American veteran who narrowly avoided death in Second World War tells story at IWM Duxford
PUBLISHED: 17:57 03 November 2014 | UPDATED: 17:57 03 November 2014
An American veteran who narrowly avoided death in the Second World War has unveiled an aircraft that tells his stirring story.
IWM Duxford’s painstakingly conserved P-51 Mustang – which will take pride of place in the redeveloped American Air Museum – was revealed by 90-year-old former ace airman Huie Lamb on Thursday.
Huie arrived at Duxford at the age of 20 to serve with the 82nd Fighter Squadron, 78th Fighter Group of the United States Army Air Forces in August 1944.

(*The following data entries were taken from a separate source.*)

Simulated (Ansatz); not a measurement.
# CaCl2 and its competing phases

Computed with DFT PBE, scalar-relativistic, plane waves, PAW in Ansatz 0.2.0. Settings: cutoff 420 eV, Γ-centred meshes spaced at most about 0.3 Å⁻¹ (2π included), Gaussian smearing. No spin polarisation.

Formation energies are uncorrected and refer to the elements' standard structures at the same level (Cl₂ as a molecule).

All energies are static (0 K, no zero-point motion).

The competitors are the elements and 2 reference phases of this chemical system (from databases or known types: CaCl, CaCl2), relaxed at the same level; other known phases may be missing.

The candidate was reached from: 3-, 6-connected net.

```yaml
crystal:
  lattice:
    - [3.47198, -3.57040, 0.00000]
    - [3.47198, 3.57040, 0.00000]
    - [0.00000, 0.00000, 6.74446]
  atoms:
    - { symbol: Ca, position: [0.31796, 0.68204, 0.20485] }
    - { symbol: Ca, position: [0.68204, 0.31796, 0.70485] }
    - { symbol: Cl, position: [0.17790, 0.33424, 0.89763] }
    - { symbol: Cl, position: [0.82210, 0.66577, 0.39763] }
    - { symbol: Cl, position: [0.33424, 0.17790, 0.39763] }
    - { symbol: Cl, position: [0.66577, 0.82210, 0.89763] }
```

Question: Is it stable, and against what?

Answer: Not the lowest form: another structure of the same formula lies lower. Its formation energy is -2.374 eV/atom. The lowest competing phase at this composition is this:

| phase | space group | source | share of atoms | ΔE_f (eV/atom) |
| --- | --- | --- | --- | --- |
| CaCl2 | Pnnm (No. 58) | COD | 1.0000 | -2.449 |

On his first mission in the aircraft Etta Jeanne on December 29, 1944, Huie was one of the few pilots to survive when an engine fire forced them to bail out and parachute into the icy cold waters of the North Sea.
He was rescued by another aircraft pilot who spotted him in the water, but a doctor later told him that had he been in the sea for five minutes longer, he would have died.
Huie amassed more than 200 hours of combat flying, destroying an official count of 5½ aircraft in the course of his 61 missions.
The 78th Fighter Group flew a total of 450 missions out of RAF Duxford with a loss of 128 pilots.
“I always enjoy coming back here,” Huie said. “I particularly enjoy visiting the Officers’ Mess, I have a lot of fond memories of being there.
“We had a guy who played the piano at night and we did some singing, although we weren’t very good singers!
“I enjoy visiting the squadron facilities where, when we weren’t flying, we’d read tech orders or play cards.
“Our squadron was based right next to the briefing room, it was a good feeling to go there again.”
IWM Duxford’s conserved and repainted P-51 Mustang represents Huie’s second aircraft Etta Jeanne II, named after – like his first aircraft which did not survive – his younger sister.
Of the newly-conserved P-51 Mustang, Huie said: “It’s unbelievable. I never dreamed I’d see it.
“When I think of all the hard work that has happened to put it in the condition it’s in, it’s heartwarming.”
The P-51 Mustang will form the centrepiece for Huie Lamb’s story, told as part of the new interpretation in the American Air Museum, when it reopens in 2016.